It’s been more than 30 years since Leroux donned the red Maple Leaf crested jersey of the Nationals, but for the fans that followed the team in that miraculous 1975-76 season, the memories remain as fresh as ever. The same goes for the players who did the unthinkable and brought a national Junior A championship to Rockland, then home to about 4,000 people.

Leroux – the MVP of the championship run – would go on the play in the OHL and spend several seasons in minor-pro leagues in the U.S. and Europe. But few memories matched that magical run with the Nationals in 1976 when he was a 17-year-old rookie getting his first taste of junior hockey.

“It was unreal,” he says.

The story of the Nationals began with a steal of a deal. In 1973, the Hull Festivals decided to make the jump from the Central Junior A Hockey League (CJHL) to the Major Junior league in Quebec. With the Major Junior franchise approved, Jean-Marc Lalonde bought the dormant Junior A franchise in Hull – players and all – for $1 and moved it to his hometown of Rockland, east of Ottawa.

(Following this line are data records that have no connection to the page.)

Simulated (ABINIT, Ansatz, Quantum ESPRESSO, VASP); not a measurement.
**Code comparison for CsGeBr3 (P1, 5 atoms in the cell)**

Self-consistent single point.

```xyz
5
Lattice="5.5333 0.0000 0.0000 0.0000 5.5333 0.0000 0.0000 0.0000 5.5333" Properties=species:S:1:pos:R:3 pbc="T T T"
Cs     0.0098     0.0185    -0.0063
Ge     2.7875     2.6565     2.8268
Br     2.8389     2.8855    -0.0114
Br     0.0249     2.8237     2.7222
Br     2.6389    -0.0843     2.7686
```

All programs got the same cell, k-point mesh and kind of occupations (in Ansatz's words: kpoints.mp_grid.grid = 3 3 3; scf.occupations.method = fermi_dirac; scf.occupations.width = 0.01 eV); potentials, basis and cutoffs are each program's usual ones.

The Rockland Nationals joined the CJHL in 1973-74. By the third season, 1975-76, the team had developed into a contender under the direction of head coach Bryan Murray, known to hockey fans today as the general manager and head coach of the NHL’s Ottawa Senators.

After winning the league championship, the Nationals began their quest for the Centennial Cup (now the RBC Cup) with a seven-game series against the Ontario champion Guelph Platers. After losing the first two games at home and Game 3 on the road, it looked like the Nationals’ season was finished. There was even talk of taking the ice out at the Rockland arena.

“I told them not to shut down (the ice). We would get back,” recalls Lalonde, who was also mayor of Rockland at the time.

It’s a good thing the ice stayed in, as the Nationals fought back to win the series in seven games.

Bursting with confidence, the club then went on to play and beat a team from Lac-Megantic, QC, in five games. From there, it was a date with the Charlottetown Islanders in the Eastern Canadian championship. The Nationals were flying high, and so were the fans – enough of them to fill two 40-seat planes on charter flights to Charlottetown.

“People were borrowing money from the bank to follow the team,” Lalonde says.

The trip was well worth it as Rockland beat the Maritimes’ best Junior A team in four straight games.

At last, the Nationals would play for the national championship and they were about to meet the equally well-travelled Spruce Grove Mets, the champions of the west out of the Alberta Junior Hockey League.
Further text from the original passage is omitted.